I agree this should be easier, and I'd sure like to see a general solution. But there is one special case that works now if it fits your problem.
If the sum of the weights is constant (often they are designed to sum to 1 or 100 or such), then you define a
calculated_field = [weight] * [value] / 100, replacing 100 with whatever the weight sum is in your case. Then AVG[calculated_field] will be the correct weighted average as long as you don't filter out rows that would change the weight sum.
Maybe Tableau could add a new form of table calculation for weighted averages.
Here is a simpler example that works even if the weight sum is not constant. Assume your data looks like:
Course, Credits, Grade
Math, 3, 4.0
Physics, 6, 4.0
Econ, 3, 2.0
English, 3, 1.0
GPA = Sum([Credits]*[Grade])/Sum([Credits])
AGG(GPA) will be 3.0 while AVG([Grade]) will be 2.75
Still weighted averages might make a nice new kind of table calculation someday
P.S. One reason I suggest Tableau support weighted statistics via a table calc is so that the associated standard deviation, quartiles, confidence intervals could be correctly computed.
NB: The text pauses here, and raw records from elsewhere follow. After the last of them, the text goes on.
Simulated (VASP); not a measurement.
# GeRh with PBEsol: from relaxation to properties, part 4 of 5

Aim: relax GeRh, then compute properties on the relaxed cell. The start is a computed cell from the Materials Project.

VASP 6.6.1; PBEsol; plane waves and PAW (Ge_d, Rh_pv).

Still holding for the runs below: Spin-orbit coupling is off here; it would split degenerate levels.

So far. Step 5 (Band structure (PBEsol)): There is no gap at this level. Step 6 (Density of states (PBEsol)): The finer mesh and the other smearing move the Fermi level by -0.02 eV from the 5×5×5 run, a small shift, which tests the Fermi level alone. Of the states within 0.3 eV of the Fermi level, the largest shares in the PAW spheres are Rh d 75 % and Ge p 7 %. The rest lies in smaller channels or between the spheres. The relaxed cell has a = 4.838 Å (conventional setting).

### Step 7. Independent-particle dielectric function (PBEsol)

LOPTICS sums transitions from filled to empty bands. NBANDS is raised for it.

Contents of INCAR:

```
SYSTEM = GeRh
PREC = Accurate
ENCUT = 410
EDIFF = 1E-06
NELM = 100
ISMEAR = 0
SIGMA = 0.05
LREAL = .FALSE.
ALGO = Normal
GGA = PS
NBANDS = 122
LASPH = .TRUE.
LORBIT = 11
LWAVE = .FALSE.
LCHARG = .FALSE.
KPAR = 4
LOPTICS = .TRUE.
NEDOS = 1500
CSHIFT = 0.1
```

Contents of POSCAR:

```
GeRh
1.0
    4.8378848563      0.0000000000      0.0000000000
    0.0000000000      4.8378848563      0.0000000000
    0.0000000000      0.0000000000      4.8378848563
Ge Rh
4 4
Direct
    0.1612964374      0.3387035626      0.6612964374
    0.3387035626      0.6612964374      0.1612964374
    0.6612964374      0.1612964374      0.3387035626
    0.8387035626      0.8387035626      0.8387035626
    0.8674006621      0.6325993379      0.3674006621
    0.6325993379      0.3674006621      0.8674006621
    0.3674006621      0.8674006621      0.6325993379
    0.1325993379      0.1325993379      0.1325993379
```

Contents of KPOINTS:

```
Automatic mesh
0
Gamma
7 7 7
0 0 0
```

I have a slightly more complex calculation need than the credit/grade example noted above. In the typical weighted average the denominator is the formula sum ([credit]). This works only if we want the sum([credit]) formula applied at the field/group subtotal level. But what if we need the denominator to be based on the grand total? The resulting values are that contributions
example data set (sales & margin). The last column (contribution to margin) includes the value I am looking to calculate in Tableau (0.6%, 2.8%, etc). I've included an excel file with the example of it.
sales margin contribution to margin
trucks light 100 10% 0.6%
heavy 1000 5% 2.8%
cars 4-door 500 7% 1.9%
2-door 200 12% 1.3%
grand total 1800 6.6% 6.6%
tableau calc help.xls 13.5 KB
This sort of question comes up a lot. You should be able to achieve what you want with either a calculated field which uses a RAWSQL expression, as per this posting from Erin Easter:
or with a custom SQL connection, like the example I posted here:
I think Erin's approach is probably best here.
It looks like the above links are dead.
I was looking for some info on displaying proper weighted averages on a reference line. Specifically, I'm looking for the running sum of the total cost over the running sum of the land area, as of the last data point.
I was using the formula:
Avg Price per Acre = RUNNING_SUM(AVG([Cost])/RUNNING_SUM(AVG([Land Area]))
This gives the average of averages, which is not correct over the whole data set.
Instead, I changed it to
Avg Price per Acre = TOTAL(AVG([Cost])/TOTAL(AVG([Land Area]))
This sums up all of the Cost values in the entire partition and divides by the sum of the Land Area values in the entire partition. When I put this field onto the Level of Detail, it becomes available in the reference line field list as a table calculation. When applied to the reference line label, this value will show a proper weighted average (or ratio in my case).
I'm not exactly sure why the TOTAL function works here and why RUNNING_SUM does not.